Finally, we determine the use of Space-Division multiplexing as the high-level parallelization strategy for supporting the different layer configurations on the same FPGA. We can partition the FPGA statically into two regions: one for convolutions, and another for matrix-vector multiplication. We can calibrate the balance based on the specific requirements of the deep network architecture (GoogLeNet splits across 80% convolution, and 20% matrix multiplication). To limit resource idling at the cost of inference latency, we (1) replicate the design to evaluate multiple images in parallel, or (2) decompose the FPGA into subregions devoted to a subset of layers of a CNN. Unlike the Xilinx SuperTile [29], [30] overlay, our design generalizes to a range of benchmarks beyond GoogLeNet. Reconfiguration was ruled out due to an exorbitant 140 ms of programming time [31].

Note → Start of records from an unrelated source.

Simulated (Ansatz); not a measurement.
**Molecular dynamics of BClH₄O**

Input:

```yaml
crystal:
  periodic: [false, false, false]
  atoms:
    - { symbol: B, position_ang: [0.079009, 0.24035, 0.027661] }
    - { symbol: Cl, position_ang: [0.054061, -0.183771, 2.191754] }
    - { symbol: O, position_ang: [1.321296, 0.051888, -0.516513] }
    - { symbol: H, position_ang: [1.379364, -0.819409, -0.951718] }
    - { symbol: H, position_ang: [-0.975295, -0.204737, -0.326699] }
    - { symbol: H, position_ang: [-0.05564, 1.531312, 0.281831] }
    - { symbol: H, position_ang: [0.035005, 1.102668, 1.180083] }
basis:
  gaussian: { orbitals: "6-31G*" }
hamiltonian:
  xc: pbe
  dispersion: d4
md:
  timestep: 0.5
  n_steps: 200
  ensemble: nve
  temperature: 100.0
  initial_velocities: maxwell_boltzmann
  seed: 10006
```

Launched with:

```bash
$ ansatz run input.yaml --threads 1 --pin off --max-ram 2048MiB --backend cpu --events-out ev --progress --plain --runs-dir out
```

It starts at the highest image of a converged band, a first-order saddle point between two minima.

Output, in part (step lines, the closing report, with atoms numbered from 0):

# E. Overall FPGA Architecture

The Xilinx VU37P FPGA supports HBM interfaces with  $32 \times$  AXI ports with 256b 450 MHz rates feeding into the FPGA core. This is used for initial loading of the onchip memory contents and is not needed therafter for all benchmarks (except Transformer, see Table I later) as the weights and worst-case activation state is <35 MB. It also includes 960 URAM288 blocks, 9024 DSP48 slices, and 4032 RAMB18k blocks. Our architecture can support 960 computing blocks configured as 480 3×3 Convolution tiles, or 240 Length-9 Matrix-Vector Multiplication tiles. The Convolution tiles perform 2  $3 \times 3$  convolutions across 18 DSP48 blocks configured in SIMD=2 mode thereby processing 36  $8b \times 8b$ multiplications and 36 24b accumulations per cycle. The Matrix-Vector Multiplication tile can process four dot products of length 9 to yield a throughput of 36 8b×8b multiplications and 36 48b accumulations per cycle.

# IV. METHODOLOGY

# A. FPGA Mapping

We describe our designs directly in RTL component-level instantiations of DSP48, RAMB18, and URAM288 blocks and associated controllers for orchestrating data movement and control flow for convolutions and matrix-vector multiplication. We use Vivado 2018.2 for our experiments and use a tight 1 ns timing constraint for the CAD tools. We generate explicit physical location mapping for the DSP, and RAM components, and supply customizable pipelining to enforce the high-frequency design constraint. We measure the resulting frequency of the mapped design, and interconnect utilization metrics to quantify the extent of wiring reduction. We map our designs to the Xilinx UltraScale+ VU37P FPGA xcvu37p-3.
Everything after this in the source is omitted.